The year 2013 has not been an easy one for President Barack Obama. A formerly friendly media has started to ask hard questions, his supporters on the left accuse him of following the policy pathways of George W. Bush, and the right excoriates him for, well, living.
Things are not completely gloomy, however – the President has followed up on his seminal April 2009 speech on nuclear disarmament in Prague with a call in June from Berlin for further reductions to nuclear arsenals. That speech included a call for further reductions in deployed strategic nuclear weapons by the U.S. and the Russian Federation, as well as an intention to “seek bold reductions in U.S. and Russian tactical weapons in Europe.” This is significant: the U.S. has never attempted to negotiate controls on this class of weapon, and interested parties the world over will be watching Washington, Moscow and Brussels carefully for signs of progress. There are powerful interests that must be overcome first, however, demanding strong leadership by President Obama.
The U.S. maintains some 180 nuclear weapons in Europe, hosted by five NATO allies: Belgium, Germany, Italy, the Netherlands and Turkey. The northernmost three host nations are keen for domestic political reasons to remove U.S. B61 nuclear gravity bombs from their territory, and public support for their presence is also low in Italy and Turkey. Pollsters in 2006 found that only 36% of host-nation citizens knew American nuclear weapons were present in their country; when so informed, almost 70% called for their removal.
Support might be higher if the B61 made military sense, but it lacks the fundamental feature of a nuclear deterrent: credibility. NATO pilots concede a B61 mission, undertaken in aging, non-stealthy fighter-bombers with limited range, would amount to suicide. Nor do the Russians fear the B61 “deterrent” force – their concerns are for advanced American precision-guided conventional weapons, and for NATO’s deployment of U.S. ballistic missile defence technology in Europe.
For distinct political reasons, several NATO allies are opposed to changes in the nuclear status quo. The former Soviet republics Estonia, Latvia and Lithuania fear Russian coercion. Poland has similar fears, although it actively seeks NATO negotiations with Russia for mutual reductions of these weapons. France, resolutely committed to maintaining nuclear deterrence, fears that the removal of U.S. B61s from Europe will reward and encourage anti-nuclear sentiment among NATO allies and leave its own air-to-surface missiles as the only short-range nuclear weapons in Europe (both France and the United Kingdom possess submarine-launched nuclear missiles).

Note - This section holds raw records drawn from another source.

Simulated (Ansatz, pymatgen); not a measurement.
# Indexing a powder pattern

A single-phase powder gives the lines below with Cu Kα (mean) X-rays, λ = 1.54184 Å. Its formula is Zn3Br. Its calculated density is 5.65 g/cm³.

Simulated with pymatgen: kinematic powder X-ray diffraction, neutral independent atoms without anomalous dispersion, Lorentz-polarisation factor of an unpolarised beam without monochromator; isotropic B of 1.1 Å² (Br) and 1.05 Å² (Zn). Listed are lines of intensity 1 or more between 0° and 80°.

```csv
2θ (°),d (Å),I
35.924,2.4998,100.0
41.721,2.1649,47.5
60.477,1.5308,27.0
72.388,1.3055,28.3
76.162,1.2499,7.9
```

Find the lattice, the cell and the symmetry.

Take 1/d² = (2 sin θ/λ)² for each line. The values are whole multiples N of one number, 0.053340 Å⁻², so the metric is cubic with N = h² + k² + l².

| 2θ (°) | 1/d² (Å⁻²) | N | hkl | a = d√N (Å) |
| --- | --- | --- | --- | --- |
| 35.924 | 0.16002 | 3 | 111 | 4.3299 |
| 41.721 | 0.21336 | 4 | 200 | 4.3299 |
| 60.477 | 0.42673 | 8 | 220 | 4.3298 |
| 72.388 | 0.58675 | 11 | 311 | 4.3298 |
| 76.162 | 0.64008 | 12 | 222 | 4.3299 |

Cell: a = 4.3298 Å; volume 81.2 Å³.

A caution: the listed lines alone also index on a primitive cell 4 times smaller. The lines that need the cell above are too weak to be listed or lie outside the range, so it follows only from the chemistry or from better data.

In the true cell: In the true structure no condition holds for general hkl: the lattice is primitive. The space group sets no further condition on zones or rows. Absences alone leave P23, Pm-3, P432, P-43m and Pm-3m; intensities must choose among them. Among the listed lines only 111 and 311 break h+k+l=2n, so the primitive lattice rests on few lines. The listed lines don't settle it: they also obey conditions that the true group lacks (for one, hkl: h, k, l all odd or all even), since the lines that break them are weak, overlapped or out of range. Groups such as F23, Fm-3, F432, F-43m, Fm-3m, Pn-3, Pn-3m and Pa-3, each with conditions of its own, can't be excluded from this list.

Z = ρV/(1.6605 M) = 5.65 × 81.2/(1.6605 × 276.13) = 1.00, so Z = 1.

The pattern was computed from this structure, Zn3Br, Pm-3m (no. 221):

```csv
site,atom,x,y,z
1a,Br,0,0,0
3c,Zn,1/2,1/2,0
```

These concerns are unfounded. NATO allies agree that U.S. strategic nuclear forces (nuclear-armed missiles based in the U.S. and on its nuclear submarines) offer the “supreme guarantee” of their security. They even concede that the only potential use of the B61 is political, i.e. reassuring nervous allies that U.S. security guarantees under Article 5 of the North Atlantic Treaty still mean something. Nevertheless, the nuclear-sharing conservatives within NATO have so far thwarted every effort by those who would reduce or eliminate the B61 presence in Europe. Instead, when change comes, it will be driven by one of two forces: a decision for removal by one or more of the B61 host nations; or as so often in NATO history, American political leadership, which has so far been sadly lacking in NATO nuclear-sharing debates.
Those who remember President Obama’s bold call from Prague in April 2009 for a world free of nuclear weapons have been puzzled by the lack of U.S. leadership at NATO on this issue. An examination of recent-year U.S. military budget requests, even the unclassified public versions, offers some strong clues, however. At a time when drastic budget cuts threaten almost all U.S. military operations and procurement strategies, the B61 is due for a + billion “life extension program” that will do far more than “maintain a credible nuclear deterrent without producing new weapons” as the U.S. National Nuclear Security Administration claims: it will in fact create a precision-guided nuclear gravity bomb, a global first.
The reason for the secrecy behind this agenda is simple – new nuclear weapons have been forbidden by U.S. policy since 2010. The so-called life extension program for the B61 is in fact a multi-billion dollar attempt by the U.S. Departments of Defense and Energy to evade presidential policy. Resistance by NATO allies to eliminating B61 nuclear bombs from Europe can be overcome with firm leadership, tact and diplomacy; but the stealth campaign to thwart President Obama’s Prague agenda threatens to push meaningful nuclear reductions into the very distant future, indeed.
It therefore behoves those who believe in the vision of a world free of nuclear weapons to lend their support to President Obama during his final years in office – there being no guarantee that the next resident at 1600 Pennsylvania Avenue will be such a firm supporter of nuclear disarmament.